DJI Pocket 3 vs Sony ZV-E1 for Filmmakers

DJI Pocket 3 vs Sony ZV-E1 for Filmmakers

I’ve been shooting with the Sony ZV-E1 for the last year. I’ve made countless reviews on YouTube and this website, and it’s one of the best cameras for videos I’ve ever used.

When I saw the DJI pocket 3, I knew it couldn’t replace the footage from my ZV-E1, but I was curious if the footage was good enough for my needs.

After using it for the past month, I’ve found that the footage is somewhat limited in comparison, but it still stands out as an incredible video camera for the value.

This is the best camera for low light video. It features a 12 mp full frame sensor that shoots 10 bit 4.2.2 4k 60/120 and s-log/cinetone.


The stabilization in the ZV-E1 and Pocket 3 is surprisingly similar. I tested all the footage with dynamic image stabilization with the ZV-E1 watching the video side-by-side I had a hard time telling the difference.

The footage wasn’t perfect, and both cameras wobble up and down when walking, but the Pocket 3 was the winner. It was less jittery, had better panning/tilting, and much more suitable for handhold work.

When panning with the Sony ZV-E1 it’s much hard to get clean results even when shooting at 60 fps and slowing down the footage.

You’re also going to get a lot more unique gimbal footage with the pocket 3. For example, the pocket 3 has a dedicated gimbal that has FPV mode, tilt lock, and follow. The ZV-E1 only stabilized footage.

The ZV-E1 is also limited when using off brand lenses. I noticed slightly worse video quality when using my Samyang lens when compared to a Sony native lens, but the difference was slight.


When it comes to portability and ergonomics, the Pocket 3 is the obvious winner. As the name implies, it’s pocketable. With the case on you can easily put it in your pocket and take it everywhere without looking like a videographer.

The ZV-E1 is the smallest mirrorless camera I’ve ever used, and while it’s not pocketable, it’s not the heavy either. It fits perfectly in a small bag, sling, strapped to your neck or capture clip, and It’s easy carry around on longer backpacking trips.
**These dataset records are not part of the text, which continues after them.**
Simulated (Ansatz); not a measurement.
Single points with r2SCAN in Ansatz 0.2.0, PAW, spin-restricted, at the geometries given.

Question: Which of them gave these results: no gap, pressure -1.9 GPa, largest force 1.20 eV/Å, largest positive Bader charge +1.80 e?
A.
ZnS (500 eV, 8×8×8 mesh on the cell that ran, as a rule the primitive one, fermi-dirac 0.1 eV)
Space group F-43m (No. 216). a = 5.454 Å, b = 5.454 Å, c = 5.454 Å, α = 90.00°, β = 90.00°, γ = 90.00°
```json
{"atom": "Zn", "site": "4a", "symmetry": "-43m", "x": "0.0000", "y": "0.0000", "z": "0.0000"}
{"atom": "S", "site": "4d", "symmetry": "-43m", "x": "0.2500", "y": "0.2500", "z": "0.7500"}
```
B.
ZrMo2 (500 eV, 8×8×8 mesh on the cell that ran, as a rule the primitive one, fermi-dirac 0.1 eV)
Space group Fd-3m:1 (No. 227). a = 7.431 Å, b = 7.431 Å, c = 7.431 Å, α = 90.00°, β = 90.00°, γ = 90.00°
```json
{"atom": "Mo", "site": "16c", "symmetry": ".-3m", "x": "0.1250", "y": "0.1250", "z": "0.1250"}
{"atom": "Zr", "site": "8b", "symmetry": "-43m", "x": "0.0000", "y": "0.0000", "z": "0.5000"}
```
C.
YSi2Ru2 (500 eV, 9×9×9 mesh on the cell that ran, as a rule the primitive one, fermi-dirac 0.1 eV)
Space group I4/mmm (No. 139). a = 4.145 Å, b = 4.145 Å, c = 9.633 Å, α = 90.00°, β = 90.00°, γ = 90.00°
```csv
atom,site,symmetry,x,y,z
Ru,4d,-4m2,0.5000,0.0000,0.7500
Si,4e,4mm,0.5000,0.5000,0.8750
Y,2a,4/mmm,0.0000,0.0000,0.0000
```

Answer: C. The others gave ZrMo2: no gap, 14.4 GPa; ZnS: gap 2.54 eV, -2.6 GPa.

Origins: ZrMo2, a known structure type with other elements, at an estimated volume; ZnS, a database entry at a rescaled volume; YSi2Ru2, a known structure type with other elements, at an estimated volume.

The reason I prefer the pocket 3 for portability is the handle grip. It’s much easier to hold for vlogging or briefcase mode, and that’s how I’m usually holding it. I also love that I can double press the joystick and the camera will return to a level position.

You could also use a small tripod for the ZV-E1, but I find myself not using it as much, and it’s an extra item to lug around.

The pocket 3 is also much easier to film than an iPhone or GoPro. It has a much more comfortable grip and it fits the contour of your hand. I have yet to find anything that makes filming this compact and comfortable to use.

Build Quality

I don’t have much to say about build quality, but if need a rugged device go with the ZV-E1 or a GoPro. The build quality of the Pocket 3 is plastic, and it’s not weather resistant. It’s also difficult place on a flat surface because of the gimbal movement.

Thus far I haven’t had any issues with build quality, but I’m not sure if it would still work if it was dropped.

The ZV-E1 is of a higher caliber. It isn’t water proof, but it performs fine in light rain.


The DJI Pocket 3 monitor size is about 2 inches while the monitor size of the ZV-E1 is 3.25. Sometimes I find the screen size of the Pocket 3 limiting because it’s so tiny. I’m still getting used to it, but the screen on the ZV-E1 is way better and it greatly improves the filming experience.

With that said, you can pair the Pocket 3 with a smartphone, and it actually works really well. So if you really need that screen real estate, you can still use your smartphone as an external monitor.

Transferring Files and Pairing

Transferring files and pairing the Pocket 3 to a smartphone makes video editing so much more convenient. This function is available for the Sony ZV-E1, but the process is painful.

Most of the time my ZV-E1 fails to pair to my smartphone, and downloading video files are impossibly too large to work. This works much better on the ZV-E1 for photos, but even then it’s usually too much of a hassle than inserting the SD card into the card reader.

The Pocket 3 has a micro SD card, but I usually don’t need it. In most cases, I can transfer the files directly onto my iPhone and airdrop them to my computer.

DJI appears to be the winner when it comes to file transfers. I still have issues with my new GoPro and I still have to pull out the micro SD card and plug it into my card reader.

DJI’s system isn’t perfect. It would be nice If I could airdrop the files directly to my Mac, but it’s much better than any other camera I’ve used.

Image Quality

The image quality is actually quite good from both cameras. I prefer the color science of the ZV-E1, noise, and it’s also better due to the ability to change lenses.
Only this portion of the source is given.